Timothy was an early Christian evangelist and the first first-century Christian bishop of Ephesus.
Background
Timothy was born in Lystra, a city of the province of Lycaonia in Turkey, probably between a. d. 25 and 30.
The name Timothy (Gr. Timotheios, "god-fearing") signifies that his family were Greek sympathizers of the Jewish religion.
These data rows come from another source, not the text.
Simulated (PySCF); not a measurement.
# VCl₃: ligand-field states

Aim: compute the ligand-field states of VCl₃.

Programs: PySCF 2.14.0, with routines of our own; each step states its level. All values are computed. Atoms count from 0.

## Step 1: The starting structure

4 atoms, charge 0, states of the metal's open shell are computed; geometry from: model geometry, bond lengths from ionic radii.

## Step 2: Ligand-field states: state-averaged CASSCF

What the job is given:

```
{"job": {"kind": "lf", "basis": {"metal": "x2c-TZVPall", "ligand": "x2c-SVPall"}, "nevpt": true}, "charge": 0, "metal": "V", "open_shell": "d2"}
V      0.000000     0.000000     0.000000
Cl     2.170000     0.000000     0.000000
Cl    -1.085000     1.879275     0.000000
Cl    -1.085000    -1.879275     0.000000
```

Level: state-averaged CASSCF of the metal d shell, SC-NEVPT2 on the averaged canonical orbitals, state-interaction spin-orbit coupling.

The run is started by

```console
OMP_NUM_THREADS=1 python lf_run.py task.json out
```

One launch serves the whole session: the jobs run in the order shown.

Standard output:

Although Acts 16:1 describes his mother as "a Jewish woman who was a believer" this cannot possibly be the case, since her name Eunice.
Career
On his second visit to Lystra in 50, Paul discovered Timothy, taking him as a colleague but first circumcising him out of respect for his Jewish mother and the custom of the Jews in whose communities they were to do mission work (Acts 16:1–3). Timothy worked with Paul and Silas and helped found churches, notably in Corinth, Thessalonica, and Philippi. He apparently accompanied Paul to Ephesus and Asia Minor (Acts 19:22; 1 Corinthians 16:10–11). As the presence of his name in the first verses of Colossians, Philemon, and Philippians indicates, he was subsequently associated with Paul’s imprisonment at Ephesus. In the Pastoral Epistles he is solely in charge of the Christians at Ephesus, possibly the site of his release from prison as chronicled in Hebrews 13:23.
Tradition, probably based on New Testament inferences, made him first bishop of Ephesus, where he was allegedly martyred under the Roman emperor Nerva. One legend asserts that he was clubbed to death by a mob for protesting against the orgiastic worship of the goddess Artemis.
Paul’s two Pastoral Epistles addressed to Timothy reveal concern for his well-being, and he is praised in 1 Corinthians, Philippians, and Romans. He is also mentioned in 1 and 2 Thessalonians and 2 Corinthians. St. John of Damascus states that Timothy witnessed the end of the life of the Virgin Mary.